Unix Programming - can I ensure data integrity with mmap?

This is Interesting: Free IT Magazines  
Home > Archive > Unix Programming > August 2006 > can I ensure data integrity with mmap?





You are viewing an archived Text-only version of the thread. To view this thread in it's original format and/or if you want to reply to this thread please [click here]

Author can I ensure data integrity with mmap?
Henry Townsend

2006-08-15, 7:20 pm

I've RTFM-ed but cannot be sure I correctly understood so ... what I
want to do is simple. There's a set of files being written to. As soon
as each file is "done" it needs to be uploaded to a server. This has
begun to cause serious performance degradation because (a) the files may
be large, (b) the server can be slow and, most importantly, (c) files
must be uploaded *immediately* upon being "done" because another process
may overwrite them at any time.

So my new idea is to mmap() the file as soon as it's ready, then stack
up a bunch of them and deliver them all at a better time. The idea is
that by having a file descriptor open to each file and with the right
set of flags to mmap, I can ensure that my view of the data is fixed as
of open/mmap time even if another process writes to it. I cannot find
such a guarantee in the documentation but I think/hope I'm just confused
about nomenclature. Is there a way to use mmap to guarantee an
unchanging view of file contents? I have no plan to write to the file
myself (so O_RDONLY and PROT_READ are fine), I just need to be protected
from writes by others.

MAP_PRIVATE says I can write to my mapping without disturbing anyone
else's view, but how do I get the reverse scenario?

Thanks,
HT
Rich Teer

2006-08-15, 7:20 pm

On Tue, 15 Aug 2006, Henry Townsend wrote:

> I've RTFM-ed but cannot be sure I correctly understood so ... what I want to
> do is simple. There's a set of files being written to. As soon as each file is
> "done" it needs to be uploaded to a server. This has begun to cause serious
> performance degradation because (a) the files may be large, (b) the server can
> be slow and, most importantly, (c) files must be uploaded *immediately* upon
> being "done" because another process may overwrite them at any time.

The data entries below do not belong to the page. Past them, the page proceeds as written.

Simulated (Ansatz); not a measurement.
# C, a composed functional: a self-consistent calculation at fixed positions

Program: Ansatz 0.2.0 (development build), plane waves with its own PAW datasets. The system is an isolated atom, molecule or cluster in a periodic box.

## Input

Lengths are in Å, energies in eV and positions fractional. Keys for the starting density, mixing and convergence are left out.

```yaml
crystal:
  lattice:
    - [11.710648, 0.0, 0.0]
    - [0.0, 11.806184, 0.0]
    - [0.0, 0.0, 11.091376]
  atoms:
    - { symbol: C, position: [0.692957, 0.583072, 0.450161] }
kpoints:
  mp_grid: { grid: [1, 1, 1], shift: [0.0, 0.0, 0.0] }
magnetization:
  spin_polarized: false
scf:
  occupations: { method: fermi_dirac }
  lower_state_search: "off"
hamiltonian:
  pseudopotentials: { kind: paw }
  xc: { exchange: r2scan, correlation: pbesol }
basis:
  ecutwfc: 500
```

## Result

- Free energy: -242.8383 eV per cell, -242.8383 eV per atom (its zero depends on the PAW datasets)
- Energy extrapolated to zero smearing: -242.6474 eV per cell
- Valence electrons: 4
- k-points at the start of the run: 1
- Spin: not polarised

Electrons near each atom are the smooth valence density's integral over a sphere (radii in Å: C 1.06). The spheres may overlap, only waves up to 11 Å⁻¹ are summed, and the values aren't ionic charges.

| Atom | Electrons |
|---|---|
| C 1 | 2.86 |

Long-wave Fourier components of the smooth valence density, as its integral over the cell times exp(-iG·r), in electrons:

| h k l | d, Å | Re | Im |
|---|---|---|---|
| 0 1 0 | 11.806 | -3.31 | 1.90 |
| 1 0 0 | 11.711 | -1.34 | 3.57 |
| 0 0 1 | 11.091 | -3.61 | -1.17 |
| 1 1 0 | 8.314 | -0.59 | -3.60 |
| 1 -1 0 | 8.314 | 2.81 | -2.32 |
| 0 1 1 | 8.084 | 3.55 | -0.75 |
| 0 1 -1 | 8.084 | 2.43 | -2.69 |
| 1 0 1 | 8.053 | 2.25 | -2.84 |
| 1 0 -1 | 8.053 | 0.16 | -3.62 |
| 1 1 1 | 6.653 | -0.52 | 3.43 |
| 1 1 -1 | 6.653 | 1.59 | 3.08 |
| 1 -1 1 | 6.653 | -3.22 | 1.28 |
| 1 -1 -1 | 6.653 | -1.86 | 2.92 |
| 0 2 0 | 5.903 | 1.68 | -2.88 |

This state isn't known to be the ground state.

Not sure if mmap will work as you want, but how about renaming the file, and
stack up a bunch of those for later uploading? Provided the renamed file is
on the same file system as the original one, the rename will be atomic.

HTH,

--
Rich Teer, SCNA, SCSA, OpenSolaris CAB member

President,
Rite Online Inc.

Voice: +1 (250) 979-1638
URL: http://www.rite-group.com/rich
Logan Shaw

2006-08-15, 7:20 pm

Henry Townsend wrote:
> I've RTFM-ed but cannot be sure I correctly understood so ... what I
> want to do is simple. There's a set of files being written to. As soon
> as each file is "done" it needs to be uploaded to a server. This has
> begun to cause serious performance degradation because (a) the files may
> be large, (b) the server can be slow and, most importantly, (c) files
> must be uploaded *immediately* upon being "done" because another process
> may overwrite them at any time.


(c) sounds like your fundamental problem here, and I can't see how
mmap() or anything else is going to help you with a situation where
your file can be overwritten before you can get around to trying to
save it.

> So my new idea is to mmap() the file as soon as it's ready, then stack
> up a bunch of them and deliver them all at a better time. The idea is
> that by having a file descriptor open to each file and with the right
> set of flags to mmap, I can ensure that my view of the data is fixed as
> of open/mmap time even if another process writes to it. I cannot find
> such a guarantee in the documentation but I think/hope I'm just confused
> about nomenclature. Is there a way to use mmap to guarantee an
> unchanging view of file contents?


I can't imagine how there would be. The computer only has a finite
amount of storage, and everything must either be in RAM or on disk
(or both). Having two separate views of a file would, in the general
case, require having two separate copies: one that will remain the
same, and one that can be changed. And as far as I know, no Unix
operating system does this copying, either by copying up front or
by reserving the space for a copy and then doing a copy-on-write.
To do so would require potentially a huge commitment of resources
when you do a mmap(). For example, you could have a 500 MB file, then
mmap() it read-only, then in another process modify the file, then
mmap() it read-only again in yet another process, then repeat 1000
times. The system would have to reserve 500 GB of space to ensure
that the writes could succeed. Alternatively, I guess it could fail
writes even to pieces of files that already exist (which shouldn't
fail due to lack of disk space, normally, since they are overwriting
N bytes with another N bytes, and thus not using up extra space),
but that would probably cause problems.

So, one possible solution that I can think of is to consider
unlinking your files from the directory that contains them. If
the problem is that some software you can't control (like an FTP
server) looks in a certain directory and likes to overwrite things
in there, you could rename() your file into some other directory
that the software doesn't know about. Since rename() only changes
directories and doesn't actually touch the file, as long as the
other process hadn't opened it prior to it moving, that would do
the trick. And rename() should run pretty fast since it only
changes directory entries and doesn't have to copy the contents
of the file.

- Logan
Henry Townsend

2006-08-16, 1:24 am

Logan Shaw wrote:
> (c) sounds like your fundamental problem here, and I can't see how
> mmap() or anything else is going to help you with a situation where
> your file can be overwritten before you can get around to trying to
> save it.


Sorry, I had a brain cramp and confused the guarantee that a file will
remain available even if *unlinked* if a file descriptor is open to it,
with a guarantee that the data seen via that file descriptor would not
change if it was subsequently *written to*. But clearly that's wrong.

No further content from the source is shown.